As my Bride’s Diplomacy Guide is printing out — I love this moment! Ink on paper means it’s concept-to-book — let me tell you about the amazing date that Joe planned…
We drove out to Chester to go apple picking. Since I’m a romantic, I imagined an endless field of bright, red shiny apples in bright green trees, a red-and-white checkered picnic blanket, bushels and bushels of apples with which to make strudel and apple pie, then some hot cider at the farm stand. Maybe I’d even climb a tree and toss a few apples down to him. We got to the farm — and farm area in NJ is BEAUTIFUL — and noticed some signs on the fence at the entrance to the orchard: “Apples are biennial. We had a bumper crop last year, so there are no apples to be picked. But you can pay us a quarter for a bag to pick up all the crappy apples on the ground.” (I’m paraphrasing). Since we’re both optimists, we figured there HAVE to be apples still on the trees. So we held hands and walked into the orchard, navigating mud puddles and deep ruts from the tractors. Rather than apple picking, we went Apple Stepping, trying not to slide on rotten apples…and it was great. Joe has the best sense of humor on earth, so we joked our way through the orchard before going to a different farm a bit up the road. The farm with the buffalo and the corn maze.

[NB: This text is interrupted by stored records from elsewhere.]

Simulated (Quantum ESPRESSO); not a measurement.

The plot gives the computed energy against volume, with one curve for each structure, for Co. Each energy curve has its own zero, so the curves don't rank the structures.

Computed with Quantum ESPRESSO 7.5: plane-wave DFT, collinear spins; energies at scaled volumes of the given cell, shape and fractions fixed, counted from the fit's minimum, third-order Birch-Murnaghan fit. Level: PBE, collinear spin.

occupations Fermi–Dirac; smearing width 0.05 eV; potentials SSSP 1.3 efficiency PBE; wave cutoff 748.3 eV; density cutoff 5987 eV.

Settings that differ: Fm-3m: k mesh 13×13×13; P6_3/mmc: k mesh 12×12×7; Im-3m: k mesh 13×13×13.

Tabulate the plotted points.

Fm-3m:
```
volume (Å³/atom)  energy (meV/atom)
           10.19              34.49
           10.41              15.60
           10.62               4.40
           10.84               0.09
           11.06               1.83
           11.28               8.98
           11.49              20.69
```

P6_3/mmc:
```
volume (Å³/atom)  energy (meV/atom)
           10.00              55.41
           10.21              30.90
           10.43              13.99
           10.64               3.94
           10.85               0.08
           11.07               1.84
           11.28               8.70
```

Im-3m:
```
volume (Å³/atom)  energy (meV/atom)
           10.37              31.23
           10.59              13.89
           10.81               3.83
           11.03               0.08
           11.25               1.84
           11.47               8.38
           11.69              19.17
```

Seriously, if you don’t know NJ farm country, get there. It’s fantastic.
So there we are at farm #2. And the first thing we do is go into a corn maze. But first we had to watch the Liability Video. No smoking in the corn maze, no cursing in the corn maze, no picking the corn, etc. That opens up a LOT of jokes about what you CAN do in the corn maze. So there we are, two educated, accomplished people, with crayons and workbooks to answer the Captain Corncob (or whatever his name was) trivia questions at each stop in the maze. We’re moving through the maze, using the ‘which way feels right’ intuition compass to guide us — and this thing is HUGE. There are wooden elevated bridges so that you can get a feel for where you are in the maze, tight twists and turns, and the winds are blowing the dry corn stalks, hawks circle in the sky (Joe jokes that they’re actually buzzards for the people who don’t get out of the maze), and about 40 minutes in, we get hit with extreme thirst and hunger. I felt like I was on Survivor, and it got less and less fun by the minute for both of us. We’re turning corners, and I’m saying, “I don’t want to learn anything else!” when we run into Captain Corncob’s inexplicable astronaut trivia (Huh?). Yeah, that’s about enough of this…so we figured out our way back to the entrance — since we had entered at the exit, technically, we finished the thing — and we were free. It was fantastic, and there just might be some notes still written on dry corn husks in that maze (It wasn’t in the video that you couldn’t write on the corn husks!)
We grabbed lunch at the farm stand and then discovered that they had espresso and cappuccino inside the farm store. Espresso and cappuccino! And it’s my guess that those vats out back held all the apples from the other farm. Genius! 😉 We then went to see the buffalo, who was resting quietly while some woman was shouting ‘Here buffalo! Here buffalo! Come on, buffalo!’ And then she yelled at her husband, ‘Do NOT give the buffalo an apple if he doesn’t listen to me!’ I absolutely love moments like this. Snapshots of people’s interactions. They will, I’m sure, show up in one of my novels someday. As will a cornmaze. Use what you know.
So Joe planned the perfect fall date…made all the better by how quick he is with the rapid-fire jokes about the unexpected. He makes the unpredictability of life something to look forward to. And he made this a fantastic weekend. I’m all recharged and ready to take on a bigtime pitching week before taking off two days to set up for the Halloween party. We’re still getting RSVPs — the word is out. As for costumes, I’ll save that report for tomorrow.